We’re excited to introduce you to the always interesting and insightful Alex Lancial & Jim Tuttle. We hope you’ll enjoy our conversation with Alex Lancial below.
Alex Lancial, looking forward to hearing all of your stories today. To kick things off, we’d love to hear about things you or your brand do that diverge from the industry standard.
With every film we create, we’re trying to create something new. Whether it’s a new way to tell a story, a new experience to curate with or clients or a new technique we’ve been itching to try out. We’re proud to say our films are 100% unique every time we create them, and that’s largely due to our background in journalism. Jim started his career as a newspaper reporter and eventually transitioned to visual journalism, while Alex spent most of college making documentaries. We like to take the same approach we would with a documentary film. This translates to more than just a shooting or editing style. It means getting to know our clients or couples really well before we put them in front of cameras. It means building a relationship first so the film we create is unique to them.

Alex Lancial, before we move on to more of these sorts of questions, can you take some time to bring our readers up to speed on you and what you do?

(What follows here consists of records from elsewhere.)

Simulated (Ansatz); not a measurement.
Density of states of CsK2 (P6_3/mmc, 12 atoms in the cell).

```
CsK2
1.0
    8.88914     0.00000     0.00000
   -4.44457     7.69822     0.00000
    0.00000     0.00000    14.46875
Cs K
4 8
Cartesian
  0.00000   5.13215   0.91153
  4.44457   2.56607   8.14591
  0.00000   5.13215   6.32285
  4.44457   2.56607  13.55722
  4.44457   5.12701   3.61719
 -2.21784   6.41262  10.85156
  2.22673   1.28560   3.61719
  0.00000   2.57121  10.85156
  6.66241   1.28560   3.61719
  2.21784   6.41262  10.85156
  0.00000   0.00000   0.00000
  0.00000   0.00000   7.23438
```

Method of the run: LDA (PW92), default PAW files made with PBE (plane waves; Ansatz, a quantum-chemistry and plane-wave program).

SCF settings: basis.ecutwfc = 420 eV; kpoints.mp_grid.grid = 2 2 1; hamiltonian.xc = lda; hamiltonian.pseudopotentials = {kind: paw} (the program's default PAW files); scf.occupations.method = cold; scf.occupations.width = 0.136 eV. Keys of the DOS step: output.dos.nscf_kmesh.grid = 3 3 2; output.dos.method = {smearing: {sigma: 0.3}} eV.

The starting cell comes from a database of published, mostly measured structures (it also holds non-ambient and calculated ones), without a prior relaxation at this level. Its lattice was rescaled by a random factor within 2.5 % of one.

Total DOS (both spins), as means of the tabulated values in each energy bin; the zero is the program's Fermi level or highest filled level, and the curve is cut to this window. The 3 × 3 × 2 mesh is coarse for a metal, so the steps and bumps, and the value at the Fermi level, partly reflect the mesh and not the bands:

We’re Alex (she/her) and Jim (he/him) and we met working together as visual journalists in Arizona. While reporting and filmmaking together over a summer, we became fast friends, and started dating a year later. After about three years, Jim proposed and Alex fell in love with the whole process of planning a wedding, from picking out the venue to seeing the gorgeous images after. So when the fun of nuptials was over, we knew we had to do something to make weddings a permanent part of our lives.
We’ve both been photographing, filming and editing for more than 10 years, and decided to turn our wedding hashtag #HesMyHuckleberry into a wedding videography company. We prioritize gorgeous cinematography, clean sound, sweet edits and, above all, storytelling.
Putting together a wedding film is sort of like creating an amazing meal. We take all the great ingredients we captured and transform them into something you want to watch over and over. Couples praise us for our engaging edits that truly let them relive their day and ALL the feels. Our style is cinematic storytelling with a touch of vintage nostalgia. Our films are never dull, usually sentimental and always unique.
What else should we know about how you took your side hustle and scaled it up into what it is today?
Jim will let Alex take this one:
So we moved to Phoenix in 2016 and started our own production company. We bought all our own equipment and did some amazing work for international development organizations and non profits. We started our wedding brand shortly after we got married in 2018. At the time we were both working as instructors and contractors for the Walter Cronkite School of Journalism at Arizona State University, where I went to school and where we met. Weddings were a way for me to scratch an itch to do something a little more creative and fun so we did our first few in 2019. We learned A LOT from our first four weddings, mainly that they are so much different than other events we’ve shot and we were seriously needing experience with them. I also figured I could create a business page on wedding planning sites like The Knot or Wedding Wire and have leads magically come to me, but of course that was a failure.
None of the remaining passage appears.